I have the following problem related to a porous surface and the flow of material across it. I understand that fluid mechanics would give the ideal answer, but I would like to make an approximation using geometrical means to see if there is a physical basis for an alternative treatment of the problem.

So here's the situation. Imagine you have a rectangular plate with a width and a height of $\displaystyle a$ and $\displaystyle b$ respectively and a 2D Cartesian coordinate system with the bottom-left-hand corner of the plate representing the origin. At the top of the rectangular plate is a slot of width $\displaystyle a$ which acts as a sink that can allow any volume of material to pass through it (at least using sensible flow conditions used in the problem). The rectangular plate is porous such that at a given time, small packets of substance (such as air) pass through the surface at a rate of $\displaystyle \dot{n}$ per unit area in a uniform manner and flow over the surface to the slot at the top. The packets of air follow the shortest path, so in this first case this path is vertically upwards to the slot. We also wait long enough so that the system is in equilibrium before trying to assess the characteristics of it.

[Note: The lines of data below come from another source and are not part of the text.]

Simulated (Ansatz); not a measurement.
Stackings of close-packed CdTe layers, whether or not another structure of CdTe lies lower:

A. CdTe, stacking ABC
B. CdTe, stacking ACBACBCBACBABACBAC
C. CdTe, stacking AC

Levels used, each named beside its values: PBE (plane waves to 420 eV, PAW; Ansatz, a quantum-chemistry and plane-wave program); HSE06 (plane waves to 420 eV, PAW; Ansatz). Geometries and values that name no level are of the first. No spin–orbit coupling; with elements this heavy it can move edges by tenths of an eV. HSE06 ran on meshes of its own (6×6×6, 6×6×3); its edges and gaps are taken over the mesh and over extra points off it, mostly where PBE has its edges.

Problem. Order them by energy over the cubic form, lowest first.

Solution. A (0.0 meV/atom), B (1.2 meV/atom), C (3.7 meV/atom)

Let's create a new variable $\displaystyle z = z(x,y)$ which is the sum of the number of mass packets at a given coordinate passing through that point. In the above example, a plot of $\displaystyle z$ would given a 'ramp' where at the base of the rectangular plate $\displaystyle z=z(x,0) = 0$ and at the top $\displaystyle z = z(x,b)$ is a maximum.

Since the path taken by a packet will be $\displaystyle b-y$, this function will be $\displaystyle z = \int^y_0 \dot{n}(b-y') dy'$ where $\displaystyle y'$ is just a temporary variable to avoid confusion with $\displaystyle y$. It is independent of $\displaystyle x$ because the packets only travel vertically upwards.

Lets define a new variable $\displaystyle S = \int z dx$ where $\displaystyle S$ is just the sum of $\displaystyle z$ over the slot area. In our case the slot is thin, so we instead integrate over the length of the slot. The solution to S for the above case is $\displaystyle S = \dot{n} \frac{ab^2}{2} = \dot{N}\frac{b}{2}$, which is just the total number of mass packets over the whole area multiplied by the average path length, which is $\displaystyle b/2$.

I now want to calculate the exact same problem, but instead of having a thin rectangular slot of width $\displaystyle a$ acting as a sink, we have a point sink positioned at the top of the plate half way across it $\displaystyle (x,y) = (a/2,b)$. Anyone care to give it a go?

Last edited by Benit13; November 17th, 2014 at 02:25 AM.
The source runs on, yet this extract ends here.